The cost of the Purchased Options and net proceeds from the sale of the Sold Warrants were recorded in stockholders' equity.
Depreciation and amortization expense was $1,057.5, $917.3 and $764.2 in 2008, 2007 and 2006, respectively. The increase in depreciation and
amortization expense in each year was primarily attributable to intangible asset amortization expense which increased by $76.1 and $51.8 in 2008 and 2007,
respectively, associated with increased acquisition activity. Higher amortization expense associated with an increase in capitalized software development costs
contributed $33.3 and $26.4 in 2008 and 2007, respectively, to the increase. A general growth in our property, plant and equipment balances in each year also
resulted in greater depreciation expense of $30.8 and $74.9 in 2008 and 2007, respectively.
We have a credit line of $50.0 in the United States. As of December 31, 2008, we had no borrowings outstanding on the line of credit. The credit line
bears interest at the bank's base rate and requires us, upon utilization of the credit line, to meet certain financial covenants with respect to limitations on losses.
In the event the covenants are not met, the lender may require us to provide collateral to secure the outstanding balance, if any. At December 31, 2008, we
were in compliance with the covenants.
At December 31, 2008, our total cash, cash equivalents, and short-term and long-term investments were $9,177.5. This balance includes approximately
$1,840.8 held by VMware and $3,587.5 held by EMC in overseas entities. Our investments are comprised primarily of debt securities that are classified as
available for sale and recorded at their fair market values. At December 31, 2008, with the exception of our auction rate securities, the vast majority of our
investments were priced by pricing vendors. These pricing vendors utilize the most recent observable market information in pricing these securities or, if
specific prices are not available for these securities, use other observable inputs. In the event observable inputs are not available, we assess other factors to
determine the security's market value, including broker quotes or model valuations. Each month, we perform independent price verifications of all of our
holdings. In the event a price fails a pre-established tolerance check, it is researched so that we can assess the cause of the variance to determine what we
believe is the appropriate fair market value.

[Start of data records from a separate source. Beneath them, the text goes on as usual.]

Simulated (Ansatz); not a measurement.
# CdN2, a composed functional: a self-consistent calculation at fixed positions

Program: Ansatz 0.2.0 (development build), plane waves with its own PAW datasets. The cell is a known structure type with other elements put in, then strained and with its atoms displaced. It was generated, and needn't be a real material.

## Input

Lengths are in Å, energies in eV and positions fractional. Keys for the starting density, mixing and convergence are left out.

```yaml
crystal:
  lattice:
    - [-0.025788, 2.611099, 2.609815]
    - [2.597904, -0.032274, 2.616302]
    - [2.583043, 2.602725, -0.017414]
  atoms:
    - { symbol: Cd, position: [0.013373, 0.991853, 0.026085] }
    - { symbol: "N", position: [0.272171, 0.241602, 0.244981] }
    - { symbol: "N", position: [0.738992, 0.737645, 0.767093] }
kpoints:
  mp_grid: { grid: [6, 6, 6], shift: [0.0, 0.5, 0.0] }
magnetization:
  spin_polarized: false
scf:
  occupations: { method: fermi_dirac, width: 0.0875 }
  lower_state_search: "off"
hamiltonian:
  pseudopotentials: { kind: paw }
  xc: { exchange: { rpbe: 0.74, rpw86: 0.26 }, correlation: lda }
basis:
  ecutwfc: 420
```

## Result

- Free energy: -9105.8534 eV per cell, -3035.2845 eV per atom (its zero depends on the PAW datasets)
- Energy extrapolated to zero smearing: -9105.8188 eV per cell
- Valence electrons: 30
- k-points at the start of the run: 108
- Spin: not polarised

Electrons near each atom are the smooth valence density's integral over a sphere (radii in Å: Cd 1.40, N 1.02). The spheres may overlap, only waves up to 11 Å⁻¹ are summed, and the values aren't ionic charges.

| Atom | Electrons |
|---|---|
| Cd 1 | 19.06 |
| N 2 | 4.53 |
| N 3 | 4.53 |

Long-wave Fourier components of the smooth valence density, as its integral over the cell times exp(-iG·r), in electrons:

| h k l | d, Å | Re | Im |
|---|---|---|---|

At December 31, 2007, our available for sale, short and long-term investments were recognized at fair value which was determined based upon quoted
market prices. At December 31, 2008, auction rate securities were valued using a discounted cash flow model. The assumptions used in preparing the
discounted cash flow model include an incremental discount rate for the lack of liquidity in the market ("liquidity discount margin") for an estimated period of
time. The discount rate we selected was based on AA-rated banks as the majority of our portfolio is invested in student loans where EMC acts as a financier to
these lenders. The liquidity discount margin represents an estimate of the additional return an investor would require for the lack of liquidity of these
securities over an estimated two-year holding period. During the fourth quarter of 2008, we increased the liquidity discount margin from 3.0% to 5.0% as a
result of declining market conditions.